I’m trying to generate a mesh to display connected segments representing street lines in a mini map. I have problem with vertex orientation that my math knowledge has hard time to resolve.

Let’s consider 3 points p0, p1 and p2.

enter image description here

I use this code to create the vertices from the segment between p0 and p1 (the same code is then used for the segment from p1 to p2):

height = 2.0f; // desired line thickness
vertices[0] = new Vector3(p0.position.x, p0.position.y - height / 2.0f, 0);
vertices[1] = new Vector3(p1.position.x, p1.position.y - height / 2.0f, 0);
vertices[2] = new Vector3(p0.position.x, p0.position.y + height / 2.0f, 0);
vertices[3] = new Vector3(p1.position.x, p1.position.y + height / 2.0f, 0);

The result looks like this:

enter image description here

Not that bad, except that the "thickness" of the line is not constant. If you look closely to the segment left and right borders, they are aligned (going from bottom to top). The problem comes from the “height” variable that is added or subtracted too naively to the positions.

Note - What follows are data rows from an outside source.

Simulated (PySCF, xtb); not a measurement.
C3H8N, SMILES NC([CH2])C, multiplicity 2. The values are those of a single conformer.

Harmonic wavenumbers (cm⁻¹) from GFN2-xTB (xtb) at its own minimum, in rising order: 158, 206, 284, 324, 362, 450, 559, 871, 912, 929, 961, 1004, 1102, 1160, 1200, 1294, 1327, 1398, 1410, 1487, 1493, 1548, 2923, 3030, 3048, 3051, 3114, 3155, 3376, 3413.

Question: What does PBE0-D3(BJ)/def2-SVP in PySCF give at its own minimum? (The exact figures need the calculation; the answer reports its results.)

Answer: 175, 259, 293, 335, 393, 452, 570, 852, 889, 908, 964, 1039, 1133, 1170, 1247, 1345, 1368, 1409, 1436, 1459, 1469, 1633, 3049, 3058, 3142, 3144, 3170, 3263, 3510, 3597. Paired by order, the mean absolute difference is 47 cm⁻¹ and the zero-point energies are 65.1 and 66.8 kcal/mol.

What I’d like to have is something like this, with oriented borders / vertex.

enter image description here

However I don’t know how to proceed.

Any help or comment would be appreciated. Thanks for your time.

**** EDIT **** Thanks to @wondra's solution I managed to do what I needed to. Here is how:

    // Returns point of intersection
    // TODO: check if lines are parallel
    public Vector3 LineIntersection(Vector3 p1, Vector3 p2, Vector3 p3, Vector3 p4)
        float ma = (p2.y - p1.y) / (p2.x - p1.x);
        float mb = (p4.y - p3.y) / (p4.x - p3.x);

        float ba = p1.y - (p1.x * ma);
        float bb = p3.y - (p3.x * mb);

        float x = -(ba - bb) / (ma - mb);
        float y = ma * x + ba;

        return new Vector3(x, y);


    // @wondra's solution
    Vector2 dir = (sec_node.position - prim_node.position).normalized;
    Vector2 perp = new Vector2(dir.y, -dir.x);

    vertices[vert_idx]      = prim_node.position + (perp * -height / 2.0f);
    vertices[vert_idx + 1]  = sec_node.position + (perp * -height / 2.0f);
    vertices[vert_idx + 2]  = prim_node.position + (perp * height / 2.0f);
    vertices[vert_idx + 3]  = sec_node.position + (perp * height / 2.0f);

    if ( vert_idx > 4 )
        int vert_idx_bis = vert_idx - 4;
        vertices[vert_idx] = LineIntersection(vertices[vert_idx], vertices[vert_idx + 1], vertices[vert_idx_bis + 1], vertices[vert_idx_bis]);
        vertices[vert_idx_bis + 1] = vertices[vert_idx];

        vertices[vert_idx + 2] = LineIntersection(vertices[vert_idx + 2], vertices[vert_idx + 3], vertices[vert_idx_bis + 3], vertices[vert_idx_bis + 2]);
        vertices[vert_idx_bis + 3] = vertices[vert_idx + 2];
/// --- END LOOP

Lets start with the easiest, the segment from p0 to p1. First of all you need the perpendicular direction to this segment. To do this get the "normal" direction first simply subtract one point from the other, then use the well-known trick to get perpendicular vector (swap coords and negate one):

Vec3 seg01_dir = (p1 - p0).Normalize();
Vec3 seg01_perp = new Vec3(seg01_dir.y, -seg01_dir.x, 0); //I assume 2d data(!)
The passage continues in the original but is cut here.